On the banning of books

Jawaharlal Nehru

With some Congress MPs set on getting Arun Shourie's `Worshipping False Gods' banned, it is worth recalling Nehru's views on censorship. The following article was written in March 1929:HUMAN nature is notoriously perverse. One has but to forbid a thing or taboo it to make it attractive.

And out of the fear of taboo and its fascination arises the eternal conflict in man, the age-long struggle to escape from the wiles of the evil one. But, alas, escape is difficult, for Satan peeps in at every corner and beckons to the unwary, and perhaps even more so to those who have been forewarned.

Even saints are not beyond his reach, for legend tells us that the holy rishis were sorely tempted by the apsaras of Indra's court, and all the great ones of the earth have had to go through the slippery valley of temptation.

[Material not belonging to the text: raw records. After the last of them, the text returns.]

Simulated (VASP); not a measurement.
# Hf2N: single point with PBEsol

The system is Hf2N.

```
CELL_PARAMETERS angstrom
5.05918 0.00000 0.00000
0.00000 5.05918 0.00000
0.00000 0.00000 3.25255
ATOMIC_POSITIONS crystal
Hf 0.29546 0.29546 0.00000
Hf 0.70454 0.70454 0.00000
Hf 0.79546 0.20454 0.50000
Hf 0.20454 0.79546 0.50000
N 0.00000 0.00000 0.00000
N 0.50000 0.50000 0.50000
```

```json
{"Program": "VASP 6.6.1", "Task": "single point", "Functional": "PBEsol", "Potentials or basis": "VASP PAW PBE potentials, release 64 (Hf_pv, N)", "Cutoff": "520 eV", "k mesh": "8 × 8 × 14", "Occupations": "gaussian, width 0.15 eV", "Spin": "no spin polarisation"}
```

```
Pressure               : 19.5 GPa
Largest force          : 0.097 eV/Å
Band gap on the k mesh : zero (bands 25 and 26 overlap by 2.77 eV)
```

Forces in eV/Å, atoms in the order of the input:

On this conflict the scientists of the modern age have built the structure of psychoanalysis and we are told that all the ills that flesh is heir to arise from it.What then is to be done? Is evil to be allowed to flourish unchecked lest the very checking of it increase its fascination? For, undoubtedly, the sins of this world would lose half their flavour if they were not forbidden.

It may be that their chief attraction lies not in them but in the red livery that society makes them put on. Discard the livery and see them for what they are worth -- naked and unbeautiful and unattractive. But it is not easy to do away with the livery and its fascination. Centuries of taboo have engraved it on our minds and hearts and only a long and laborious course of instruction can right our perspective...But let us leave these high problems to philosophers and psychoanalysts and the like. I am concerned at present with the banning of books.

The papers have recently announced that the Viceroy or the Home Member or the Governor-General and his whole Council put together have prescribed a recent addition to the `Today and Tomorrow' series. I have a soft corner for this series and... I am afraid I am a little prejudiced against the Viceregal crowd. My sympathies were therefore entirely with the book without knowing in the least what it contained.

With the perversity of human nature to which was added the perversity of the Indian politician I determined to read the book in case chance threw it in my way. Subsequent researches, however, led me to the discovery that the book was largely a record of the adventures of the author in the brothels of Calcutta and from his ripe experience garnered in these surroundings he had judged India and prophesied about her future.

He informs us that he encountered honourable members of Council there. Perhaps his experiences were confined to the pre-reform days; otherwise he might have encountered even bigger fry. For, may we whisper it, those whom viceroys and governors delight to honour are seldom known for anything except ignorance and incompetence.

Presumably, the government has banned the book to protect the good name of India. There was I believe a cry for the banning of Katherine Mayo's Mother India also. But I must confess that I see no logic or sense in this suppression of books. From the larger point of view I do not believe in the official censoring or proscription of books in any country... But even apart from this, if India is to be protected from the evil effects of the book it should be proscribed in other countries.

No one in India is likely to be misled by a journalist's account of Calcutta brothels...It is dangerous power in the hands of a government: the right to determine what shall be read and what shall not. And it almost always fails to achieve its object.

Those who wish to do so can usually get hold of the proscribed book. In India the power is likely to be misused and has been misused a hundred times. We have to be careful therefore lest one right use of the power is held to justify its misuse on scores of occasions.